Labor Officials Turn to Courts to Stem Violations

Attempts to stop or even curtail the ongoing, flagrant violations of federal labor codes by L.A. garment makers are proving largely futile, and labor officials are openly conceding that they have no effective strategies for dealing with the situation.

Despite years of efforts to combat unpaid overtime, low wages and unsafe working environments, such conditions remain widespread in the region's massive and extremely competitive garment industry. Regulators say they are relatively helpless to stop the labor-law violators because they are woefully outnumbered. Meanwhile, activists can help only a handful of workers at a time, as manufacturers, contractors and others assert that retailers are to blame for forcing shops to severely cut corners in order to stay in business.

"While we may have, in any one day, at least one or two investigators out there...there are 5,000 shops producing goods," said Gerald Hall, deputy administrator of the western region of the Labor Department's Wage and Hour Division.

A recent U.S. Department of Labor survey taken among a sampling of garment shops in the area showed that compliance with the Fair Labor Standards Act had dropped to one in three shops.

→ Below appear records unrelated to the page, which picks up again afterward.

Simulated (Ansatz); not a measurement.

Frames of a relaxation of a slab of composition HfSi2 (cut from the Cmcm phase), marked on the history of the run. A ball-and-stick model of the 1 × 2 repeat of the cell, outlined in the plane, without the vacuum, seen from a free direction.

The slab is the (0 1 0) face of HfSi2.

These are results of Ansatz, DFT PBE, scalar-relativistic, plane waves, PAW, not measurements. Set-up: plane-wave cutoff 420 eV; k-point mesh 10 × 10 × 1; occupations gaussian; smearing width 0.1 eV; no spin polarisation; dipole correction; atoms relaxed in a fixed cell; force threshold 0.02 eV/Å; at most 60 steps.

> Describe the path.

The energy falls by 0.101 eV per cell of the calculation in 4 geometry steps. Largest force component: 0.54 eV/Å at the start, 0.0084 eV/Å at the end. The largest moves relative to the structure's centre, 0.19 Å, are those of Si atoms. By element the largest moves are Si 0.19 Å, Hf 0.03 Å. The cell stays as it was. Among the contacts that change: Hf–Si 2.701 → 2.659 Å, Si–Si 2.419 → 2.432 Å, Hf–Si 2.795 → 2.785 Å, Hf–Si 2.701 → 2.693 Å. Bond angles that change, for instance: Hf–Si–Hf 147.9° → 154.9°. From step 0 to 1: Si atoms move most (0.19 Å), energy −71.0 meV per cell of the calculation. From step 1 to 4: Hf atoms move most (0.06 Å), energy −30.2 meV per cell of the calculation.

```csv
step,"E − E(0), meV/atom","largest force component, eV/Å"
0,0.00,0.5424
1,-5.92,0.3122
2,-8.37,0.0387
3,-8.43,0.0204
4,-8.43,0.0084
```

Hoping to toughen penalties for violators, the department is starting to shift its focus from the shops to the courts.

"It is my goal this year to have our office come up with some contempt citations," Hall said.

The plan is to make greater use of the "hot goods" provision of the Fair Labor Act that makes it illegal to ship goods made by shops that violate federal labor laws. However, the department won less than a handful of judgments against noncompliant contractors last year under that provision. That was a record, according to Hall.

Pursuing the "hot goods" provision won't do much good, said Edna Bonacich, co-author of "Behind the Label: Inequality in the Los Angeles Apparel Industry."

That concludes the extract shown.